The men stood around the large 36-inch color TV, encased in the fine wood finish of an expensive 1960’s television. They spoke a language that was indecipherable to me. Grunts and cheers. Screaming at the TV. “Ah, Christ, that was a terrible call.” “Go! Go! What’s the matter with you?” They spoke a raw angry tribal language I did not understand. The violence of their shouting frightened me. I was probably five or six years old.
The storyline never varied. It was a family event. Probably Thanksgiving, Rosh Hashanah or Passover. My uncle had recently bought a beautiful large home which became the gathering place for family and friends for holiday events. The women mostly helped out in the large kitchen getting the dinner ready alongside the help that worked for my aunt and uncle. A few women sat in the living room talking. The men all gathered in my uncle’s study to watch football. They never helped with the food. They never offered. They knew their place in the social order. If you were a man, your place was in the study, standing in a loose semi-circle surrounding the large color TV watching football or some other sport like baseball.
As a child, I went to a few football games at the old Franklin Field, on the University of Pennsylvania campus in Philadelphia, with my father. The highlights of the game for me were the purchase of a bobblehead doll of an Eagles football player. I did not care about which player my father got me. I did not know the game or the players, but I like the bobblehead dolls.
Beyond a very young age, maybe nine or ten, my father stopped taking me to football games. I suspect I resisted going. The game bored me. The violence of the game scared me. And truth be told, my father was not someone who ever watched a football game at home. Football was not part of our everyday home life. Dad only watched football with the men at social gatherings.
Football has always been a mystery to me with complicated rules and a level of anger, physicality, and brute force that frightened me as a child. Football for me was like a foreigner not understanding the language or customs of the country they are visiting. Watching my uncle and his brother, my father, along with my older cousin Jimmy and the other men invited to whatever family event was in progress, circle the television in my uncle’s study to watch a game of football, was to have entered a foreign land. The violence and anger of the men’s shouting frightened me. The language they spoke was foreign and had no meaning to me. I did not understand the game and did not want to. Usually, I fled the room for safer spaces in the house.
My visits to my uncle’s den while the men watched football were always short-lived. The men never welcomed me into their world. They never tried to teach me the game. In truth teaching me football was my father’s job and he had failed. I am sure that Dad had tried to explain football to me, but I suspect it fell on deaf ears. I could not get my head around any sports topic and soon became bored. Even today when someone tries to explain football to me my mind begins to wander and I get anxious to talk about something else.

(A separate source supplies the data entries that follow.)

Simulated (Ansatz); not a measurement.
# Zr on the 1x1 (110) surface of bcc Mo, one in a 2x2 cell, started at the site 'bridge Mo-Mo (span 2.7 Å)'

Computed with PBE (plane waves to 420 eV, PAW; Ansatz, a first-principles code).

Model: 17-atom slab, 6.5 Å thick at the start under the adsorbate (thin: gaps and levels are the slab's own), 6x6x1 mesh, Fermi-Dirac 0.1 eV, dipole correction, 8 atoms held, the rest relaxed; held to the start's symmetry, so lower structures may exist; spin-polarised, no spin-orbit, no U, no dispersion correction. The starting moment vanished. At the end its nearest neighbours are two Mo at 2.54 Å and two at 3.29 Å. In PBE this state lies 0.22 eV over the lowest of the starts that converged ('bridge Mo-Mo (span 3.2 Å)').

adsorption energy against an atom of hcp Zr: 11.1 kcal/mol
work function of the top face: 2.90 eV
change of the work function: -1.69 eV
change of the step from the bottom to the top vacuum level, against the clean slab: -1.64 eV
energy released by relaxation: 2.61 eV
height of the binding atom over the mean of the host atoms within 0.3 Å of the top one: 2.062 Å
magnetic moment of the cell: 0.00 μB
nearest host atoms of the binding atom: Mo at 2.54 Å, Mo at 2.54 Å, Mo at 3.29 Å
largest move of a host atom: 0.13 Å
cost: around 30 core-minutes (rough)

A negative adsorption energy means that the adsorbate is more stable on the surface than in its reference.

In the den, the anger and rough physicality and force of the man’s words as they watched football made me want to flee the room. I felt like I did not belong there. The men made me unsure of myself with the certainty that there was something very wrong with me. I did not measure up to these men. Why was this world of men so foreign to me? It was my tribe and I should have been able to enter their circle and been a part of the event, but I was not.
There was a room full of my cousin’s toys just off the kitchen that I often fled to after my brief visits to my uncle’s study. I usually played alone. At that time my aunt and uncle had three children. A daughter my age, another daughter two years older than me, and a male cousin, Jimmy, who was five years older. Jimmy was handsome and athletic. My grandfather adored Jimmy, who was later killed by a drunk driver as he rode his bicycle home from a friend’s house when he was fourteen years old.
When Jimmy died my grandfather had a large painting commissioned of him in his football uniform, taken from a school photograph. Jimmy had posed on one knee, in uniform, football helmet resting on the ground in front of him. He was blondish with a handsome face cut from some all American template. Jimmy excelled at sports and was the quarterback for his school’s football team. In later years, whenever I would visit my grandparent’s apartment, the large painting of Jimmy in his football uniform was the central focus of the living room. The painting hung in stark contrast to my slightly overweight, non-athletic, somewhat effeminate failings. I was now the oldest grandson, but I never achieved the love and adoration from my grandfather that Jimmy had achieved. My grandfather has long since passed away and the painting has hung in the entrance hallway in my Uncle and Aunts home ever since.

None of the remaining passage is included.